Gaza's tiny Christian community is keeping a very low profile this Christmas, traumatized by the killing of a prominent activist in the wake of Hamas' takeover of the coastal territory.
Few Christmas trees are on display, churches are holding austere services and hundreds of Christians hope to travel to the moderate-controlled West Bank to celebrate the holiday in Bethlehem. Many say they don't plan on returning to Gaza.
"We have a very sad Christmas," said Essam Farah, acting pastor of Gaza's Baptist Church, which has canceled its annual children's party because of the grim atmosphere.
PHOTO: AP
About 3,000 Christians live in Gaza, an overwhelmingly conservative Muslim territory of 1.5 million people. It has been virtually cut off from the world and its residents driven deeper into poverty since the June takeover by Hamas, which is considered a terrorist organization by Israel and the US.
Christians and Muslims have generally had cordial relations over the years in Gaza, but that relationship has been shaky since Hamas seized control and tensions were exacerbated with the recent death of 32-year-old Rami Ayyad.
Ayyad, a member of the Baptist Church, managed Gaza's only Christian bookstore. In early October, he was found shot in the head, his body thrown on a Gaza street 10 hours after he was kidnapped from the store.
He regularly received death threats from people angry about his perceived missionary work -- a rarity among Gaza's Christians -- and the store was firebombed six months before the kidnapping.
No group claimed responsibility for the killing, and no one has openly accused Hamas of persecution. But Christians fear that the Hamas takeover, along with the lack of progress in finding Ayyad's killers, has emboldened Islamic extremists.
Hamas has tried to calm jittery Christians with reassuring handshakes and official visits promising justice.
Hamas ``will not spare any effort to find the culprits of this crime and bring them to justice,'' said spokesman Fawzi Barhoum. He insisted the killing was not religiously motivated.

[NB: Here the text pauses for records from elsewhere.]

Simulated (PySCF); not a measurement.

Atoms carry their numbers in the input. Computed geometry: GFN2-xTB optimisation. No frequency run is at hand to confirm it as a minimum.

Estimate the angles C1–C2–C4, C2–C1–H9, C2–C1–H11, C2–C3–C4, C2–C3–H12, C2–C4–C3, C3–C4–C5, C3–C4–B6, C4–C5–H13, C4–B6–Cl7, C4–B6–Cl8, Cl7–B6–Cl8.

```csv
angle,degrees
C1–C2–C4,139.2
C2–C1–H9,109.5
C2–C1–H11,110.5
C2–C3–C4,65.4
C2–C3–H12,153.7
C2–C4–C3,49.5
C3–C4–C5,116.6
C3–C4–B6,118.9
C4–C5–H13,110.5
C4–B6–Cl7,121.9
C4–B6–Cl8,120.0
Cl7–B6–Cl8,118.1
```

At the Baptist Church on Sunday, just 10 people attended the regular weekly prayer service, down from an average of 70.
Farah said the church's full-time pastor, along with his family and 12 employees of Ayyad's store, have relocated to the West Bank, where President Mahmoud Abbas heads a pro-Western government. Farah said he prayed for forgiveness and love among Muslims and Christians.
Community leaders say an unprecedented number of Christian families are already migrating from Gaza -- rattled by the religious tensions and tough economic sanctions Israel imposed on the area after the Hamas takeover.
While no official statistics were available, the signs of the flight are evident. Reverend Manuel Musallem, head of Gaza's Roman Catholic church, said he alone knows of seven families that sold their properties and left the area, and 15 more are preparing to do the same.
Musallem blamed Israeli sanctions and excessive violence in Gaza for the flight.
"In previous years we didn't see this rate of migration," Musallem said. "Now, exit is not on individual basis. Whole families are leaving, selling their cars, homes and all their properties."
Many Christians privately said they would use their travel permits to leave Gaza for good, even if that means remaining in the West Bank as illegal residents. Israeli security officials said they were permitting 400 Gaza Christians to travel through Israel to Bethlehem for Christmas.
A family of four, refusing to be identified for fear their permits would be revoked, have sold their house and car and packed their bags. The wife has transferred her job to the West Bank and enrolled her children in school there.
"We fear what is to come," said her husband.